Intel was already running in to the wall with rings during Haswell-Broadwell generation. The largest server CPUs had two rings of 12 cores each and each ring had up to 5 more additional stops ( 2 for inter-ring, 1 for I/O, 1 for QPI IO, 1 for IMC/HA ).
It's a long story, but two fundamental things about Nehalem->SKL (client)) architectures worked to wreck this setup:
1) L3 cache was inclusive, that means everything in L2 had duplicate cache lines in L3, so any reads into L2 from memory or various "writes" were hitting L3
2) L3 was organized in slices on ring next to cores and slice to house certain cache line are selected by address bits. Basically if a core does a read or write, data request goes to certain slice on ring.

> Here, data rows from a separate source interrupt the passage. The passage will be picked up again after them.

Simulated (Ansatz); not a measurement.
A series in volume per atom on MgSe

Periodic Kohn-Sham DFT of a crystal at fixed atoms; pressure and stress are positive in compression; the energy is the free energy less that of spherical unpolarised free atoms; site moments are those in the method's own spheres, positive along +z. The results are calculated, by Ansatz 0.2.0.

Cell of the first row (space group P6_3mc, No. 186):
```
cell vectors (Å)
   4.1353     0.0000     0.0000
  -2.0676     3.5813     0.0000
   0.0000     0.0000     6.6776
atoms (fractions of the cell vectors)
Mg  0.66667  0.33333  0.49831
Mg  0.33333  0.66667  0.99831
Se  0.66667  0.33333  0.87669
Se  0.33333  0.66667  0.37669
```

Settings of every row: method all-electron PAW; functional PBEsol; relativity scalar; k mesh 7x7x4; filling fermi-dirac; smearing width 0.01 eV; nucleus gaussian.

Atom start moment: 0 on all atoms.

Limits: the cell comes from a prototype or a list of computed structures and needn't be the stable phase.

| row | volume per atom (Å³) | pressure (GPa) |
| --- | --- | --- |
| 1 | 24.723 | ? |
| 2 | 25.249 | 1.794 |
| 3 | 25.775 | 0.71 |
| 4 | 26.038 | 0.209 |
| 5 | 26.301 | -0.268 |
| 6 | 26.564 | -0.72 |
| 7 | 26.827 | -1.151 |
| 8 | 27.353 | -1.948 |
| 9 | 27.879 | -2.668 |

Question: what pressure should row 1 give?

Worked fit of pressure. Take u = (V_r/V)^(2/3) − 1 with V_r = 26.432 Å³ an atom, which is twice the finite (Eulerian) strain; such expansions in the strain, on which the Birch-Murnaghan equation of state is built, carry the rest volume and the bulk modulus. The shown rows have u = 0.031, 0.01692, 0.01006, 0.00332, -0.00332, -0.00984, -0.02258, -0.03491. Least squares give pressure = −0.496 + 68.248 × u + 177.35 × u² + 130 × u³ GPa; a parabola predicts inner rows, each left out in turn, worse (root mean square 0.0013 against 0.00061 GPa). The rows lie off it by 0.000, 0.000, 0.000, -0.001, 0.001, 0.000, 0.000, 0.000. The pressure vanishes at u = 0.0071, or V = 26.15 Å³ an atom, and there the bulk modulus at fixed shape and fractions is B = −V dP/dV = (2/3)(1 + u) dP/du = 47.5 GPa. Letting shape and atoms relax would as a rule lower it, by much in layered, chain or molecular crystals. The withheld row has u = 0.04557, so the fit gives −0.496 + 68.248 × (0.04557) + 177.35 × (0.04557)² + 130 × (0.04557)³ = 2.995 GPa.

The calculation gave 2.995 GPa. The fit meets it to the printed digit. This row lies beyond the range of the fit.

You can already see how that is very wrong when two rings are involved: CPU has cache lines all over two rings with varying levels of latency, IMCs are spread over two rings, so you touch both rings with read/write requests.
What is more, several cores with intensive memory access patterns can kill L3 caching (by evicting L3 cache lines for other cores) and saturate ring with request for whole chip,. And these chips all had 256KB of L2, they were super depended on LLC to carry the day.
Intel had mitigation of "Cluster on Die" -> basically splitting two rings into two NUMA nodes and going even further to split LLC cache domains, to contain LLC slices in "home" ring only. And they had a truckload of various monitoring tools, LLC allocation for VM "schemes" etc. Band aids at best and actively counterproductive in some cases.
And during HSW/BDW era cloud was taking off, noone wanted a system where a "rogue" client with 1-2 thread allocation, running say JVM type of load would kill performance for whole 48T chip?
So Intel set out to solve this problem in two ways:
1) Skylake server chips did away with 256KB of L2 and went to 1MB of L2 cache
2) L3 cache was no longer inclusive and die area was eaten by 4x larger L2 and massive AVX512 FMA units and supporting 512bit register arrays.
So amount of dependency on L3 and inter core bandwidth requirement during normal operation were cut big time due to these two factors and cloud guys (including server chimp like me) were happy. Of course Intel had to equip that chip with most anemic mesh and LLC scheme the world has ever seen (might have been beaten since by those ARM 80-128 core monsters that have kilobytes of LLC per core) . The performance scaling with more L3 was non-existant, total L3 bandwidth was horrible, resulting memory latency was okayish but as chip was basically relying on larger L2 to carry it.
I don't have any problems with ring on Alder Lake nor 2 more stops on Raptor Lake will "ruin" it. The ring has become bidirectional and wider, cores have 1.25-2MB of private L2, mitigating the achiles heel of Skylake stuff.
What is the problem, is horrible L3 latency and that is where Intel can make improvements. And it seems they are doing them in Raptor Lake.